This book is all about secrets. It follows a group of family at friends, who at first seem a close-knit group; privileged and lucky, but scratch the surface and there’s a world of tension, lies and deceit bubbling away underneath.
The story centres around one bank holiday weekend back in 2004, when the group go away to a holiday home on the coast to celebrate property millionare Sean Jackson’s 50th birthday. During the course of that fateful weekend, Sean’s marriage to his second wife Claire breaks down and one of their twin daughters, Coco, goes missing.

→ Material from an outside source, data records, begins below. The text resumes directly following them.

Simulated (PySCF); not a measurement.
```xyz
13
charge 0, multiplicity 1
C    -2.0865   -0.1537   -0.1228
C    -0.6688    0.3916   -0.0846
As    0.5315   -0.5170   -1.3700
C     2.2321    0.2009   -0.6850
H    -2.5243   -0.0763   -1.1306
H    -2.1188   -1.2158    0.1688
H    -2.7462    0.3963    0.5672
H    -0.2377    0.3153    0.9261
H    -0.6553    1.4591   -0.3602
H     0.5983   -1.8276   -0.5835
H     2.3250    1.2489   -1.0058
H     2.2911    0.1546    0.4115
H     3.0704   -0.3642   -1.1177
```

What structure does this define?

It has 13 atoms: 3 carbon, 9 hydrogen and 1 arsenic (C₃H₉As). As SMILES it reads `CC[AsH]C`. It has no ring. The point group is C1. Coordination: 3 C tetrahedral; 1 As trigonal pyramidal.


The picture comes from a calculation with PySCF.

Fast-forward to present day, we follow a first-person narrative from Mila, one of Sean’s daughters from his first marriage. Despite having been all but estranged from her father most of her adult life, she finds herself surprisingly moved to learn that Sean has suddenly died, and travels to attend the funeral along with the remaining twin, Ruby.
Through the dual timeline, Marwood delicately allows the events of past and present to come together and unfold, providing a complex character study, twisted family drama and a cracking mystery all in one. She keeps the reader on tenterhooks throughout the novel, with no idea who to trust, and the dark events surrounding Coco’s mysterious disappearance aren’t fully revealed until the very last few pages.
There’s some big, bold characters in this novel, most of them completely unlikeable. Sean Jackson himself is present for less than half of the novel, but the larger-than-life property tycoon’s actions resonate long after his death. With an over-indulgent attitude to sex, drugs and alcohol, a string of wives who seem to get younger as he gets older and a personality which is charismatic yet narcissistic in equal measure, he’s a character who you won’t forget in a hurry. And he’s just the start. Marwood has created a complex web of family secrets; a medley of bitter, vindictive personalities vying against each other to get what they want.
Near the beginning of the novel it does feel like there’s a lot of characters being introduced and it can be difficult to keep up with the unconventional family ties – but I’d advise any reader to pay close attention to even the minor characters, as they may turn out to play a bigger part in proceedings than you’d think.
The Darkest Secret really lives up to its name – it’s dark, and packed with secrets and lies. It was great way to start my New Year’s crime reading – highly recommended.